With this new information, we need to rewrite our typing rules slightly:

Γ[name <- P] |- body : X
----------------------------------
Γ |- Function name P body : P -> X

With this new information, type checking Function becomes relative straightforward:

def checkFunction(name: String, p: Type, body: Expr, env: TypeEnv) =
  typeCheck(body, env.bind(name, p)).map { x => // Γ[name <- P] |- body : X
    Type.Function(p, x)                         // Γ |- Function name body : P -> X
  }

Apply

We must now do the corresponding elimination form: Apply. Apply has two components, the function to apply and its argument, which type check as follows:

This is easily translated in our syntax:

Γ |- function : X -> Y    Γ |- arg : X
--------------------------------------
Γ |- Apply function arg : Y

This appears relatively straightforward to turn into code, except for one detail: we don’t really have a way to check whether an expression type checks to a function - at least not if we don’t already know it’s input and output types. expect expects an exact type, which we don’t have here.

This is easily remedied:

def expectFunction(expr: Expr, env: TypeEnv): Either[String, Type.Function] =
  typeCheck(expr, env).flatMap {
    case f: Type.Function => Right(f)
    case other            => Left(s"Expected function, found $other")
  }

expectFunction fails if the specified expression doesn’t evaluate to a function, and returns that function otherwise.
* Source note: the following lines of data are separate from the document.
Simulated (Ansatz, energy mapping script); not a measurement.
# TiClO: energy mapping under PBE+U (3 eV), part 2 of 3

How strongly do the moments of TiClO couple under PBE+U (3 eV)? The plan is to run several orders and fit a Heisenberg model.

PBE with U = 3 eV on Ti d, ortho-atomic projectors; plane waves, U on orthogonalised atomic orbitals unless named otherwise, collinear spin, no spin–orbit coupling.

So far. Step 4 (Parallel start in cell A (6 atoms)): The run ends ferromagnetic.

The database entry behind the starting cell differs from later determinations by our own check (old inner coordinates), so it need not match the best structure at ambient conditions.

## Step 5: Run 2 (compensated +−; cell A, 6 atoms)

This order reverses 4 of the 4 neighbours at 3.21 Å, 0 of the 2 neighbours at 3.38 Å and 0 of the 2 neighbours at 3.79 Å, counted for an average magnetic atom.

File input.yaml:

This allows us to turn our typing rules for Apply in some relatively clear code:

def checkApply(function: Expr, arg: Expr, env: TypeEnv) =
  expectFunction(function, env).flatMap {
    case Type.Function(x, y) => // Γ |- function : X -> Y
      expect(arg, x, env)       // Γ |- arg : X
        .map(_ => y)            // Γ |- Apply function arg : Y
  }

And to write an almost complete type checker:

def typeCheck(expr: Expr, env: TypeEnv): Either[String, Type] = expr match
  case Num(value)                       => Right(Type.Num)
  case Bool(value)                      => Right(Type.Bool)
  case Add(lhs, rhs)                    => checkAdd(lhs, rhs, env)
  case Gt(lhs, rhs)                     => checkGt(lhs, rhs, env)
  case Cond(pred, t, e)                 => checkCond(pred, t, e, env)
  case Var(name)                        => checkVar(name, env)
  case Let(name, value, body)           => checkLet(name, value, body, env)
  case Function(param, paramType, body) => checkFunction(param, paramType, body, env)
  case Apply(function, arg)             => checkApply(function, arg, env)

Recursive functions

Our final task is to type check let rec expressions. We have almost all the tools we need to do so, and it’s in fact a lot easier than interpreting them, but there is one problem.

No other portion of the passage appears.